Canadian Group to Launch 'Jesus Said' Campaign in Response to 'No God But Allah' Posters

Members of a Christian college in Canada will be placing posters around the Toronto Transit Commission's subway system in an attempt to counter recent posters displayed by a Muslim group declaring "there is no god but Allah."

"JESUS SAID, 'I am the way, the truth, and the life. No one come to the Father except through Me,'" the posters from the Canada Christian College (CCC) reads. The college told The Toronto Sun Monday that it would be placing posters around 50 transportation centers across the city to reach out to commuters.

The CCC poster campaign is set to be launched by May 1 and follows a similar campaign carried out this past January by a Canadian Muslim group, the Walk-In Islamic Infocenter.

"There is no god but Allah," the sign from the Islamic information center reads. "Muhammad is His messenger."
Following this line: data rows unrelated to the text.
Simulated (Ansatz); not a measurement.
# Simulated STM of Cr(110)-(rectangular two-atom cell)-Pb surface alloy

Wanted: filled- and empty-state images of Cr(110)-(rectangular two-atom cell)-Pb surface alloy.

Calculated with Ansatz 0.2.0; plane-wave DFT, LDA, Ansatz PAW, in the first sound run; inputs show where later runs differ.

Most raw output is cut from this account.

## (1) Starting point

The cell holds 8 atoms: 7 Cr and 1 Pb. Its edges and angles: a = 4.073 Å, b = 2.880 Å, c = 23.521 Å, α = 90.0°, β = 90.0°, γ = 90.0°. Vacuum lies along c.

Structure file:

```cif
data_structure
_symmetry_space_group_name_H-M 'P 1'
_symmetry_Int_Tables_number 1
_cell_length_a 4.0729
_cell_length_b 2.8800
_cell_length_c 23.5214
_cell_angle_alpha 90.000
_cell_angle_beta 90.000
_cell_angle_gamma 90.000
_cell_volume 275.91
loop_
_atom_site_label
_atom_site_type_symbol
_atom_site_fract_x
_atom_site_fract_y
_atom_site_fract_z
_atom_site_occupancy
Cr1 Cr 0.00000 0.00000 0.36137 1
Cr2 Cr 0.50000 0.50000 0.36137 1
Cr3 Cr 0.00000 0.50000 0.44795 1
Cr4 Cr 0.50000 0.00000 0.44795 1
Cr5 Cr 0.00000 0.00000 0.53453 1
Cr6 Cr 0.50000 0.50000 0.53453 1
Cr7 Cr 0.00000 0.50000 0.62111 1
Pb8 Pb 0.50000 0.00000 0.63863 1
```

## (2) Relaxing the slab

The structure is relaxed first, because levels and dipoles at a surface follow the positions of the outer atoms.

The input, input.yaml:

The display by Toronto's Walk-In Islamic Infocenter offered free Qurans and encouraged commuters to learn about Islam through visiting the center.

The Infocenter signs sparked controversy throughout the country with some arguing that the message promoted religious intolerance. Hindu and Christian groups in the country expressed their concern over the posters, as did some Muslim groups.

One member of the Muslim Canadian Congress told The Toronto Star that he was upset over the advertisement, which he found to be "in your face prophesying."

Despite the backlash, the Toronto Transportation Commission maintains that religious advertisements are legal under Canadian law.

"To refuse them would violate a person's rights and freedoms. These ads are not free and anyone can place them as long as they pay," TTC spokesman Brad Ross told The Toronto Sun.

This is not the first time that Canada has experienced controversy over belief-fueled campaigns in its transportation systems.

The TCC has permitted Christian advertisements since 2006, and in 2009 an atheist group ran a Canadian Atheist Bus Campaign by putting up posters outside buses.

The Atheist Bus Campaign was launched as part of a nation-wide campaign promoted by the Center for Inquiry Canada. The Center for Inquiry Canada "promotes and advances reason, science, secularism and freedom of inquiry in all areas of human endeavor," according to the organization's website.

 "There's Probably No God. Now Stop Worrying and Enjoy Your Life," the controversial posters read.

The atheist bus campaign posters sparked debate about religious tolerance and freedom of speech in the country and the new Christian-themed posters set to go up in Toronto's transportation systems next month are also using freedom of speech as a central pillar to the issue.

"My push was freedom of speech … We (Christians) had not had freedom of speech. But we have tested that, and we've been approved," CCC director Charles McVety told the publication.